Padres manager's Juan Soto praise proves he'd fit in perfectly on 1990s Yankees

San Diego Padres v Chicago White Sox
San Diego Padres v Chicago White Sox / Quinn Harris/GettyImages

Far too many takes about the 2023-24 Yankees' offseason have glossed over the fact that New York didn't just add a lefty slugger to the outfield. They didn't just trade for a perennial All-Star. They imported Juan Soto, a 25-year-old future Hall of Famer whose dedication to both power and patience makes the absurdly floated Ted Williams comparisons ... kinda valid.

There hasn't been a young player with his relentless dedication to getting on base, working counts and punishing mistakes for decades, and his approach to each and every at-bat will be a powerful breath of fresh air in a Yankees lineup that seems to toss away opportunities like that far too carelessly.

While "not taking any at-bat for granted" sounds like the bare minimum for any big-leaguer, it's a rarity in today's game to watch a player who'd rather make a pitcher sweat than ambush his initial offering. In fact, the Yankees' "hit strikes hard" mantra, championed by the martyred Dillon Lawson, preached attacking "your pitch" rather than waiting.
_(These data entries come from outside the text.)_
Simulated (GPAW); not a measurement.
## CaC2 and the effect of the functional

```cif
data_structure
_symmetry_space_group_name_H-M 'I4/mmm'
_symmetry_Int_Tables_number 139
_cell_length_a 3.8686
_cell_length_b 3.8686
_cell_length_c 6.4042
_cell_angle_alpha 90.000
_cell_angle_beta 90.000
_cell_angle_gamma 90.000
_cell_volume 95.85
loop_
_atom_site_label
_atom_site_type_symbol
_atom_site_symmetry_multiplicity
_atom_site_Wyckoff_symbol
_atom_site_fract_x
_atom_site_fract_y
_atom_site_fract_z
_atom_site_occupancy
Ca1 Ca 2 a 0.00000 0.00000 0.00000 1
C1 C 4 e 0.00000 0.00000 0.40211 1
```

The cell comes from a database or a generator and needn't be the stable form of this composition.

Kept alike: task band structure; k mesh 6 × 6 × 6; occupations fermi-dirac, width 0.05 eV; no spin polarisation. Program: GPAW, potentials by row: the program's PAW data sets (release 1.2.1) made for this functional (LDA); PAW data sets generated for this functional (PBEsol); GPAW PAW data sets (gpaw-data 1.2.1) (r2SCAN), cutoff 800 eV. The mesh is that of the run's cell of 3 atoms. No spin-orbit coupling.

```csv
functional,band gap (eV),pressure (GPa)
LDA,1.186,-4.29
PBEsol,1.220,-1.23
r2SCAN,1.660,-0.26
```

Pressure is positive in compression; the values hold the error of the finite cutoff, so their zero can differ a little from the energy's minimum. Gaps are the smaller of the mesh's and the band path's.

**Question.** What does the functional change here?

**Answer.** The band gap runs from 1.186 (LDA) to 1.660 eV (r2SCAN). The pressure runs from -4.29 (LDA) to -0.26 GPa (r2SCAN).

Soto, clearly, has zero issue hitting strikes hard when he receives them. But he'd rather goad the pitcher into giving him a cookie rather than trying to turn every first-pitch fastball into a beachball, mentally. According to the way current Padres manager Mike Shildt described his plan of attack this week, Soto sounds much more like a '90s Yankee than a modern slugger. Remember how effectively that lineup used to grind through pitchers, both superior and inferior? It would be nice to have that back again.

Yankees slugger Juan Soto would've fit in well in 1990s dynasty

Pedro Martinez often dominated the Yankees during their dynastic years. Facing him was ... not fun. But more often than not, even the most elite right-hander in the league wasn't able to carve up New York's nine deep into the night because he'd run out of breath in the middle innings. Look no further than Game 7 of the 2003 ALCS.

Last season, conversely, the Yankees turned almost every righty into prime Pedro, allowing an endless parade of hard-throwers with a slider to carve effortlessly through them, non-competitive frame after non-competitive frame. They were shut out a harrowing 10 times; the offense finished 24th in both runs scored and runs per game. Average right-handers completed six innings against the vaunted Yankees at a staggering pace.

Soto cannot reverse a putrid offense all by his lonesome, but should have an outsized impact on the overall team ethos. He isn't just a lefty or an All-Star or an analytics darling. He's also a throwback in the body of a 25-year-old who's excited to be here, and his approach at the plate will go further toward "bringing the Yankees back" than his star power ever could.